In the UK this is not always possible, but ideally no more than 24 hours should pass between death and the funeral unless the deceased died in suspicious circumstances and the body must legally undergo post-mortem. Embalming can take place if necessary but it is not standard practice.
Before the funeral service, relatives wash the body in milk, yoghurt, honey and ghee and then anoint it with spices. Turmeric is placed on the forehead of the deceased if she is a woman and sandalwood if he is a man.
The body’s hands are set in a position of prayer and they will be dressed in their best clothes – which may be traditional Indian clothes or modern ones – or wrapped in a white shroud, depending on the branch of Hinduism they belonged to in life.
What happens at a Hindu funeral (UK)?
Hindu funerals take place in the deceased’s own home, or that of their close family members. At the funeral the casket will be open and guests are expected to view it but not to touch it.
The service, which is led by a Hindu priest and the elders of the family, consists of chanting and prayers. Non-Hindus are welcome to join in but this is not mandatory. Traditionally there are no eulogies read for the deceased; however modern Hindu funerals in the UK are beginning to adopt the western tradition of eulogising.
Hindus always cremate their dead if possible, because they believe that it is the fastest way to free the soul from the tethers of its old body.
What happens at a Hindu cremation (UK)?
After the service the body will be taken for cremation. This is something that must be witnessed by family members and perhaps a few closest friends. It is unlikely that any non-Hindus will be invited to witness this part of the ceremony, especially due to the restrictive laws surrounding cremation and who may be present to witness it in the UK.
The position of the body at this time is very important – it must go through every doorway (leaving the house, entering the crematorium and entering the incinerator) feet first. Ideally the feet point south at this final stage.
According to Hindu tradition, the eldest son in the family must light the funeral pyre. As open funeral pyres are illegal in the UK, the modern equivalent is for him to press the button that starts the flames.
The deceased’s close family, who must witness the cremation, will pray as the eldest son circles the body, either prior to putting it in the incinerator or circling the incinerator itself.
Once the cremation is over, the family take the ashes and scatter them. Strict Hindu tradition states that they must be scattered into the Ganges and accordingly many Hindus travel to India with urns to lay them to rest in the holy river.
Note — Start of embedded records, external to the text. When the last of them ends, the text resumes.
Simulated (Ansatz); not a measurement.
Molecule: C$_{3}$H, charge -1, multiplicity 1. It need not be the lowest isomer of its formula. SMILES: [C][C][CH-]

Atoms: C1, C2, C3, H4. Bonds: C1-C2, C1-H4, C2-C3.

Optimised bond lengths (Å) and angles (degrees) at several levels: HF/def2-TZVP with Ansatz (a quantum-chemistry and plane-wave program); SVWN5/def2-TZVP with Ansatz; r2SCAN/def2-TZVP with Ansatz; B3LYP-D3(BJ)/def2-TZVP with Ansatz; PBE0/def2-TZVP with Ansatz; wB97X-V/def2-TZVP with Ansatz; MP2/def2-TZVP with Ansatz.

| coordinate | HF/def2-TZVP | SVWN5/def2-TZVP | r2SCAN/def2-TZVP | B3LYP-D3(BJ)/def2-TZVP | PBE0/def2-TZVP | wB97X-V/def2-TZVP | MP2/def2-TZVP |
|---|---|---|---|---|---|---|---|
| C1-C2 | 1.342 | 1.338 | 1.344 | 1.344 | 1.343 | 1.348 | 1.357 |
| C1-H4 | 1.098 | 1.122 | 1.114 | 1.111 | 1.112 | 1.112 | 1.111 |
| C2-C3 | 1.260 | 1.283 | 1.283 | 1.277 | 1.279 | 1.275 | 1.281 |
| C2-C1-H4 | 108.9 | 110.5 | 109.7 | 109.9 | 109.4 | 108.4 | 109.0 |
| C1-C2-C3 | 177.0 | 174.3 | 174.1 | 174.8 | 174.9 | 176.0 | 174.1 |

Although the Ganges is preferable to many, it is acceptable to scatter ashes into any river that flows to the sea. In the UK many rivers have been designated legal scattering places for Hindus, including the Thames, the Wye and the Soar.
Hindu funeral what to wear?
It is customary for guests to wear all white at Hindu funerals. The colour represents the purity of the deceased’s soul and their reincarnation, and for this reason black is inappropriate.
Casual, loose clothes to convey humility are best. Men and women should wear long sleeves and full trousers without any eye catching jewellery or bold makeup.
Wear shoes that you can take off easily, as you may be asked to remove them when entering the funeral service.
Hindu funeral flowers
Some followers of Hinduism garland the heads or necks of their dead in lotus flowers before cremation. This is due to the symbolism of the lotus in Hinduism – despite growing from mud and water, it becomes a beautiful flower. Lotus flowers therefore represent triumph over pain and adversity, purity and the ability to transgress earthly sins – a fitting symbol for the reincarnation of the deceased.
Although family members will often cover the coffin of the deceased in flowers, leaves and herbs, it is not traditional for guests to bring flowers as gifts to a Hindu funeral. The gesture is thought to complicate funeral rituals.
Should you wish to express your sympathy with a gift of flowers, send them to the family of the deceased and don’t bring them to the funeral. In India gifts of lotus flowers or yellow and white chrysanthemums, the flower of mourning throughout Asia, are most fitting.
It is common for the deceased’s family to request that guests make donations to charity (alms) or to religious organisations instead of bringing them gifts of flowers. This is considered a holy gesture, demonstrating kindness, selflessness and consideration for others even in death.
Regardless of this, however, many Hindus choose to lay a single garland before a photograph of their deceased loved one following the funeral.
Hindu funerals explained: what happens afterwards
Ten days after the funeral service, a smaller ceremony is held at home to free the soul, allowing it to rise to a higher state of being. This is a more joyful and celebrative affair than the funeral and represents closure for the family.
Visitors to this memorial ceremony bring gifts – usually baskets of fruit for the family. Hampers containing nuts, cakes and other desserts are also welcome. Guests may also bring a cooked meal for the family, either at the memorial service or around this period, to relieve them of the burden of cooking during their time of grief.
If you are bringing food to show your respect to the deceased’s family, make sure that it is vegetarian and cooked without onion or garlic, as these foods (along with animal products and alcohol) are considered worldly pleasures that cause disordered sensory states. This runs counter to the Hindu belief in detachment from the physical.